Part II of the original 1976 Agreement established the basic rules for determining entitlement to and the amount of U.S. and German benefits for persons who have worked in both countries. Under the rules which applied to the United States, if a worker had at least six quarters of coverage under the U.S. Social Security program, the worker’s coverage credits from both countries were totalized, i.e., combined, to qualify for a U.S. benefit. If entitlement was established based on totalized credits, the amount of the benefit was determined by combining earnings records from both countries to compute a theoretical U.S. benefit amount. This amount was then prorated to establish a partial benefit based on the ratio of periods of coverage completed in the United States to the total periods completed in both countries. This computation method is the one which was used in the first three social security agreements concluded by the United States—with Italy, West Germany (now the FRG) and Switzerland.
Experience in implementing those three agreements showed that using foreign earnings information to compute U.S. benefit amounts was cumbersome for both the United States and the other country. A substantial amount of time was required in some cases to secure foreign earnings records, resulting in long delays in adjudicating U.S. totalization benefit claims.

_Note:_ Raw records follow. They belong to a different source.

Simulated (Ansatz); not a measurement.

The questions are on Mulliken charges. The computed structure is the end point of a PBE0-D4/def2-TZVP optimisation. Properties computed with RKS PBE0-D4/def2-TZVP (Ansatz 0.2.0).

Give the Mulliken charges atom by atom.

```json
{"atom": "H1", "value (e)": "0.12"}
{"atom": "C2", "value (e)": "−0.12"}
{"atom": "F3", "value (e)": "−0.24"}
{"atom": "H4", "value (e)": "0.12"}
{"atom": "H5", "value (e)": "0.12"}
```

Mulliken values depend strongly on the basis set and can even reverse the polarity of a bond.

To avoid the problems created by using foreign earnings data, regulations of the Department of Health and Human Services (20 CFR 404.1918) provided a new method of computing U.S. totalization benefits within the parameters of section 233 of the Act. The revised regulations were published as a final rule in the Federal Register on July 24, 1984 (Vol. 49, No. 143, pp. 29771-29777). Under this method, totalization benefit amounts are computed based on periods of coverage and earnings credited exclusively under U.S. law. All the social security agreements negotiated and submitted to Congress after the agreements with Italy, West Germany and Switzerland were drafted so that they authorized the new method. In addition, the original agreement with Italy was revised to authorize the new method. Under the revised regulations, the original computation method continued to apply under the agreements with West Germany and Switzerland until such time as they were amended to permit use of the new method.
Article 9.1 as amended by the U.S.-German Supplementary Agreement revised Article 9.1 of the original 1976 Agreement to permit the United States to use the new computation method. The new method shortened processing time and expedited the payment of totalization benefits. Under this method, the United States computes the theoretical benefit on the basis of a worker’s earnings level during the period he or she was actually covered under U.S. Social Security. The theoretical benefit is then prorated to reflect the proportion of a coverage lifetime actually completed under the U.S. program. A coverage lifetime is defined in the revised regulations (20 CFR 404.1918(d)(2)) as the number of the worker’s benefit computation years—i.e., the years which must be used in determining a worker’s average earnings under the regular U.S. national computation method.
Under the new method, the theoretical benefit approximates the benefit amount to which the worker would have been entitled had he or she worked a full lifetime under the U.S. system at the same relative earnings level as during his or her actual periods of U.S. coverage. The pro rata benefit that is payable reflects the portion of the worker’s coverage lifetime spent under the U.S. system. The new method is comparable to the computation methods used by many Western European countries, which compute totalization benefits based solely on earnings under their own social security systems.
The first Supplementary Agreement provided that this computation method applied to any application for benefits under the Agreement that had not been finally adjudicated at the time the first Supplementary Agreement took effect (March 1, 1988). The first Supplementary Agreement also authorized the United States to recompute benefits payable under the Agreement to persons with U.S. covered earnings credited after entitlement and after the first Supplementary Agreement entered into force (March 1, 1988) using this computation method.